Improving on the Cutset Bound via a Geometric Analysis of Typical Sets
The cut-set bound developed by Cover and El Gamal in 1979 has since remained the best known upper bound on the capacity of the Gaussian relay channel. We develop a new explicit upper bound on the capacity of the Gaussian primitive relay channel which is tighter than the cut-set bound. Combined with a simple tensorization argument, this result also implies that the current capacity approximations for Gaussian relay networks, which have linear gap to the cut-set bound in the number of nodes, are order-optimal and leads to a lower bound on the pre-constant. Our approach significantly differs from the standard information-theoretic approach for proving upper bounds on the capacity of multi-user channels. We use measure concentration to analyze the probabilistic geometric relations between the typical sets of the n-letter random variables associated with a reliable code, which translate to new entropy inequalities between the random variables involved in the problem. Our approach can be extended to the discrete memoryless relay channel, and in particular, can be used to obtain surprising insights on a long-standing open problem posed by (Cover, 1987), namely, what is the minimum required relay-to-destination communication rate in order for the capacity of the relay channel to be equal to that of the broadcast cut.

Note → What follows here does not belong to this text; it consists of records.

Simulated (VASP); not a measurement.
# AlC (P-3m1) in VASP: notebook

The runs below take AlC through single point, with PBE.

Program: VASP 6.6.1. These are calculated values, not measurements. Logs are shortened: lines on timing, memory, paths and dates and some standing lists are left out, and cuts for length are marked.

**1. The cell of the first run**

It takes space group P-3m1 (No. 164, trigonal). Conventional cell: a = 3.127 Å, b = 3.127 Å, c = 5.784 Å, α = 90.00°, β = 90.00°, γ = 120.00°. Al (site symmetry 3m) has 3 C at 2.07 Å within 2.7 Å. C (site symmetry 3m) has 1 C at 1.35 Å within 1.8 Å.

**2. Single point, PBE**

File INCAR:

Ayfer Ozgur is an Assistant Professor in the Information Systems Laboratory at Stanford University since 2012. Before joining Stanford, she was a postdoctoral researcher and a Ph.D. student at EPFL, Switzerland. She received her Ph.D. degree from EPFL in 2009 and B.Sc. and M.Sc. degrees in electrical engineering and physics from Middle East Technical University, Turkey in 2001 and 2004 respectively. From 2001 to 2004, she worked as a hardware design engineer for the Defense Industries Research and Development Institute in Turkey. She received the EPFL Best Ph.D. Thesis Award in 2010 and the NSF CAREER Award in 2013. Her research interests are in wireless and network communication, information and coding theory.